A Republic, If We Can Keep It: The Founders Vs. 'Emperor Obama'

Photo Credit: Reuters

Photo Credit: Reuters

As “Emperor Obama”—to cite a title applied to Barack Obama by House Speaker John Boehner, Senator Jeff Sessions, and others—proceeds with his plan to trample the Constitution by issuing an Executive Order on amnesty for illegals, perhaps it’s worth looking back to see how the authors of the Constitution might have reacted to such a crisis.

The short answer is that the Founders worried about presidential power-grabbing, and so wrote a proper response into the Constitution. However, the longer answer is that Emperor Obama might be setting in motion a process that actually undermines the Constitution. Although he was defeated at the polls in 2014, Obama could be initiating a process that consolidates Democratic power for the rest of the century.

In Philadelphia, in 1787, Benjamin Franklin was asked what sort of government the just-completed Constitutional Convention, presided over by George Washington, had created. “A republic,” he replied. Then the great patriot quickly added, “If you can keep it.”

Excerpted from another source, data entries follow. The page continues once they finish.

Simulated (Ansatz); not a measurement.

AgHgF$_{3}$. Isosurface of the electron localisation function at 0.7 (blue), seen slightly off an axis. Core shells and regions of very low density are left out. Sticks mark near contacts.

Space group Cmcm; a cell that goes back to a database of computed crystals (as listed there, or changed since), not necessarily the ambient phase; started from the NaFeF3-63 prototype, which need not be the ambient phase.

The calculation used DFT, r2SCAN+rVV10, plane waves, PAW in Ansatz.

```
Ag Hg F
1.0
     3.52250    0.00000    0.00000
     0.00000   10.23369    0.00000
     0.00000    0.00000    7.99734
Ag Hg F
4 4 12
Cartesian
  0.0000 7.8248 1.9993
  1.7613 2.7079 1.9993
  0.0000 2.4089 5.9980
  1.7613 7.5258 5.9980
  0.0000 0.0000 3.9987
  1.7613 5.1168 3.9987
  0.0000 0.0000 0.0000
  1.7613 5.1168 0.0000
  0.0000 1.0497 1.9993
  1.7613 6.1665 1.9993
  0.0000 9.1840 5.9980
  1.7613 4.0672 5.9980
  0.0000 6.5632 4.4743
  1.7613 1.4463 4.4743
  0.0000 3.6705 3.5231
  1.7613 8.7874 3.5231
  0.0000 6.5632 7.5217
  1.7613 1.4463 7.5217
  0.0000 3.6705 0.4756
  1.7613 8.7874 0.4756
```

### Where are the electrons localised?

And that was the key point: If Americans can keep it. The following year, 1788, James Madison wrote in Federalist #51, arguing for the ratification of the Constitution, “If men were angels, no government would be necessary.” But since men are not angels, Madison continued, it was necessary to create a Constitutional system of checks and balances; as Madison put it, “divide and arrange the several offices in such a manner as that each may be a check on the other.”

Yet where would ultimate power reside? In any kind of Constitutional showdown which of the “several offices” would be decisive? Would it be the executive branch? The judicial branch? The legislative branch? In the same Federalist #51, Madison had a ready answer: “In republican government, the legislative authority necessarily predominates.”